If you grew up on Newark in the 1920s and 1930s and frequented downtown Newark as I did, you are likely to share my recollection of the old traffic control tower that stood in the center of the Broad And Market Street intersection for 14 years between the two World Wars.
This steel-framed tower with its tiny police control viewing booth 24 feet above the ground was the identifying landmark for what was, in the late 1920s the world's busiest traffic intersection 1 and the centerpiece of the bustling downtown Newark business community.
The Four Corners traffic tower was placed into service in 1925. It had been designed by Newark architect Nathan Harris. The steel framed and bronze finished tower had been built at a cost of $25,000, which had been jointly financed by the city of Newark and the Broad Street Association.
The viewing booth, astride four steel legs, was glass enclosed, with nine rectangular glass panes on each of the four sides. At the top of the tower were four eagles, one perched at each corner of the roof.
The tower was mounted on a 26-inch high round concrete base, brightly painted with diagonal black and white stripes.
A traffic policeman sat on duty inside the viewing booth, keeping traffic flowing smoothly in all four directions with hand-controlled lights above the window which indicated stop, go, and caution. The officer would gain access to the booth by climbing 14 feet up a fixed ladder and entering through a swing-open door in the floor.
The Four Corners tower, after fourteen years of service, was removed in 1939 to accommodate a repaving of Broad Street, 2 one of the most comprehensive since its first paving in 1857 with a covering of cobblestones.

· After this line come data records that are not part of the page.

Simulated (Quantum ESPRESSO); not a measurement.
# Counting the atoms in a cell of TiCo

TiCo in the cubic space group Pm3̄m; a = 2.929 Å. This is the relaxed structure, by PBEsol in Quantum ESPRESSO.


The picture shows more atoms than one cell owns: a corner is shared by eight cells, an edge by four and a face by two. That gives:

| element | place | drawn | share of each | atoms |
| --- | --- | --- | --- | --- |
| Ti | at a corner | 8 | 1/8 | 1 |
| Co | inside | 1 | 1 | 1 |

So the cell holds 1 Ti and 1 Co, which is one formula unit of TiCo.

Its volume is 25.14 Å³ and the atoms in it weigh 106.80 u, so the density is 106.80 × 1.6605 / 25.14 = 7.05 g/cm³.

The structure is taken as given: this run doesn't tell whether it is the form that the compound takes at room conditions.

The city of Newark saved the $2000 cost of removing the tower by permitting Newark attorney Samuel Kessler to pay the cost and remove the tower to a property he owned. 3
The tower site had served the city well. The site on which it stood, in colonial days, had been the site of the town water pump, at a time when Newark's city border was just 5/8ths of a mile to the west on what subsequently became High Street and is now King Boulevard.